For additional ways to customize pieces of your plots, see the ggplot2 package documentation (https://ggplot2.tidyverse.org/reference/element.html), which provides a comprehensive list.

One of the main adjustments the bbc_style() function makes is bumping up the font size to help with legibility, especially when plots made with the bbplot package are viewed on smaller mobile devices. The code first formats the title (with plot.title) using Helvetica 28-point bold font in a nearly black color (the hex code #222222). The subtitle (plot.subtitle) is 22-point Helvetica.

The bbc_style() code also adds some spacing between the title and subtitle with the margin() function, specifying the value in points for the top (9), right (0), bottom (9), and left (0) sides. Finally, the element_blank() function removes the default caption (set through the caption argument in the labs() function), “Data from palmer penguins package.” (As mentioned earlier, the finalise_plot() function in the bbplot package adds elements, including an updated caption and the BBC logo, to the bottom of the plots.)

Figure 3.3 shows these changes.

Figure 3.3: The penguin chart with only the text formatting changed

With these changes in place, you’re on your way to the BBC look.


Next up is formatting the legend, positioning it above the plot and leftaligning its text:

legend.position = "top",
legend.text.align = 0,
legend.background = element_blank(),
legend.title = element_blank(),
legend.key = element_blank(),
legend.text = element_text(
  family = font,
  size = 18,
  color = "#222222"

This code removes the legend background (which would show up only if the background color of the entire plot weren’t white), the title, and the legend key (the borders on the boxes that show the island names, just barely visible in Figure 3.3). Finally, the code sets the legend’s text to 18-point Helvetica with the same nearly black color. Figure 3.4 shows the result.

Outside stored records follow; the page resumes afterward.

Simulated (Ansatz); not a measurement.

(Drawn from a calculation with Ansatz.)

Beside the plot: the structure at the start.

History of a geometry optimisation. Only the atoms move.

Figure 3.4: The penguin chart with changes to the legend

The legend is looking better, but now it’s time to format the rest of the chart so it matches.


The code first removes the axis titles because they tend to take up a lot of chart real estate, and you can use the title and subtitle to clarify what the axes show:

axis.title = ggplot2::element_blank(),
axis.text = ggplot2::element_text(
  family = font,
  size = 18,
  color = "#222222"
axis.text.x = ggplot2::element_text(margin = ggplot2::margin(5, b = 10)),
axis.ticks = ggplot2::element_blank(),
axis.line = ggplot2::element_blank(),

All text on the axes becomes 18-point Helvetica and nearly black. The text on the x-axis (Biscoe, Dream, and Torgersen) gets a bit of spacing around it. Finally, both axes’ ticks and lines are removed. Figure 3.5 shows these changes, although the removal of the axis lines doesn’t make a difference to the display here.

Figure 3.5: The penguin chart with axis formatting changes

The axis text matches the legend text, and the axis tick marks and lines are gone.

Grid Lines

Now for the grid lines:

panel.grid.minor = ggplot2::element_blank(),
panel.grid.major.y = ggplot2::element_line(color = "#cbcbcb"),
panel.grid.major.x = ggplot2::element_blank(),

The approach here is fairly straightforward: this code removes minor grid lines for both axes, removes major grid lines on the x-axis, and keeps major grid lines on the y-axis but makes them a light gray (the #cbcbcb hex code). Figure 3.6 shows the result.

Figure 3.6: Our chart with tweaks to the grid lines


The previous iteration of our plot still had a gray background. The bbc_style() function removes this with the following code.

panel.background = ggplot2::element_blank(),

The plot without the gray background is seen in Figure @ref(fig:penguins-plot-no-bg).

Figure 3.7: The chart with the gray background removed

You’ve nearly re-created the penguin plot using the bbc_style() function.

Small Multiples

The bbc_style() function contains a bit more code to modify strip.background and strip.text. In ggplot, the strip refers to the text above faceted charts like the ones discussed in Chapter 2. Next, you’ll turn your penguin chart into a faceted chart to see these components of the BBC’s theme. I’ve used the code from the bbc_style() function, minus the sections that deal with small multiples, to make Figure 3.8.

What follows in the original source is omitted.